Two things, first: One, Delphine de Vigan's Based on a True Story is a powerful novel of suspense. Two, Based on a True Story may or may not be based on truth.

You'll read many reviews this season about de Vigan's book that mention those things and discuss one or both at length. Critics (and readers) are always eager for the story behind the story, and in this case the author presents the tease immediately, titularly. She continues in this vein by naming her narrator Delphine, and making her a middle aged Parisian writer who has recently found great success with a tell-all memoir about her family — as the real-life de Vigan did with the 2012 Nothing Holds Back the Night, in which she attempted to reconstruct her mother's mental illness.

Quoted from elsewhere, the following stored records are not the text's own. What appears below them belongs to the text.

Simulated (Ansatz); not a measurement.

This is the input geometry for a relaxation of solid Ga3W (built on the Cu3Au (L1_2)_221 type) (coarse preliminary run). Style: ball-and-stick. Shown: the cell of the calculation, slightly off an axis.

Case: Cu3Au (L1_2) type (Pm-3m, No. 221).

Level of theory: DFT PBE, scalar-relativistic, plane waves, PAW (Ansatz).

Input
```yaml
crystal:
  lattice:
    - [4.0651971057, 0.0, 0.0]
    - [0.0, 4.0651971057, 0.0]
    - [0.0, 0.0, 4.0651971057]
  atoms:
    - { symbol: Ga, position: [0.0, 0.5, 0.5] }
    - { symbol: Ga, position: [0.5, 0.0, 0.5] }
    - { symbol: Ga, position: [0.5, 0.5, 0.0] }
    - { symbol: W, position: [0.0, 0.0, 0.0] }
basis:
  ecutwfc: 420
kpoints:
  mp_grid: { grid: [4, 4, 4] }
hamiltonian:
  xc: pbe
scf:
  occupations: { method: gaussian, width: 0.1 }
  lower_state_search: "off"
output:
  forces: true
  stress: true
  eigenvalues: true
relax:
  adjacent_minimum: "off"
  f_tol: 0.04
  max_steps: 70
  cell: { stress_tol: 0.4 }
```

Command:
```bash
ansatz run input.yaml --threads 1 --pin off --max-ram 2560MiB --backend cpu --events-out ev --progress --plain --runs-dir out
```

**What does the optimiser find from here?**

Unfortunately for both de Vigan and her Delphine, the memoir also received a great deal of opposition from family members, and as Based on a True Story begins, Delphine is haunted by whether or not she should have written her last novel. She's exhausted and unable to write so much as a sentence. When an acquaintance, professional ghostwriter L. (we never learn more of her name), pushes their friendship to the point where she's moved into Delphine's apartment and is not only signing her name on checks but also acting as her body double at literary events, it seems only one end is in sight. Section epigraphs from Stephen King's Misery, that paragon of novels about tortured writers, only add to the slow, viscous suspense.

Section epigraphs from Stephen King's 'Misery,' that paragon of novels about tortured writers, only add to the slow, viscous suspense.

L. wants Delphine to get back to writing, and right quickly; L. believes that readers expect novelists to "lay their guts on the table." When readers aren't worried about whether or not L. will wind up laying Delphine's guts on the table, they may consider de Vigan's metafictional purpose in crafting this book. Certainly, she's playing with the idea of who tells a story, and how — especially in the scenes where Delphine receives unsigned nastygrams from a relative about why she should not have written her previous book.

However, the story she tells that fascinates me is the one of female friendship gone wrong, of a woman taken emotional hostage by another. Not since Samantha Harvey's masterful Dear Thief has there been such a painful evisceration of connection. As L. takes control, Delphine relinquishes it, true, but that doesn't mean she wants to disappear. She tells us early on that as a child she hated her birthday celebration because she disliked all the eyes "focusing on me, the collective emotion." L. takes advantage of Delphine's wish to evade the public eye, and for a long while it works. "I couldn't wait to go into purdah," Delphine says, primed for the elegant, organized, strength of L., a woman who seems to exist in a vacuum. Where does she live? How does she choose her beautiful clothes? What does she really want from Delphine?

Yes, all of these and more point us to the elements of suspense in Based on a True Story. But they also point us to how and why Delphine becomes entangled in L.'s web. When women meet and create friendships, there is a certain suspense in figuring out their respective roles. Who teaches, who learns? Will a new friend help you become smarter, more stylish, more connected? Will that friend be someone you see or speak to on a daily basis, or perhaps just a few times a year?

... this is a story of vampirism, but the emotional kind.

"I must say that with her I was never bored," Delphine tells us towards the book's midpoint, and that's because between the friends nothing is forbidden, especially those topics that society eschews — how to be a woman at midlife, how age affects status, what women can write about that men can't. "The power of attraction L. exerted on me was probably all of this: I admired her for her clear-sightedness about the world and about herself, but also for her ability to bluff, to play the game." Delphine hates the game and doesn't want to play it, but that willful blindness leads to real trouble as L. takes over more and more of her life.

The red alert, Delphine knows now, was when she came to believe L. was the only person who could understand her. She knows why, too. Many writers, at midlife, have children grown and flown, partners busy with their own careers, and friends scattered to the four winds. It's easy to believe that a person who "fits" you is the answer to your isolation. In the novel's (memoir's?) second half, we'll see that belief unravel rapidly. However, readers should never forget Delphine invited L. into her life — this is a story of vampirism, but the emotional kind.

Bethanne Patrick is a freelance writer and critic who tweets @TheBookMaven.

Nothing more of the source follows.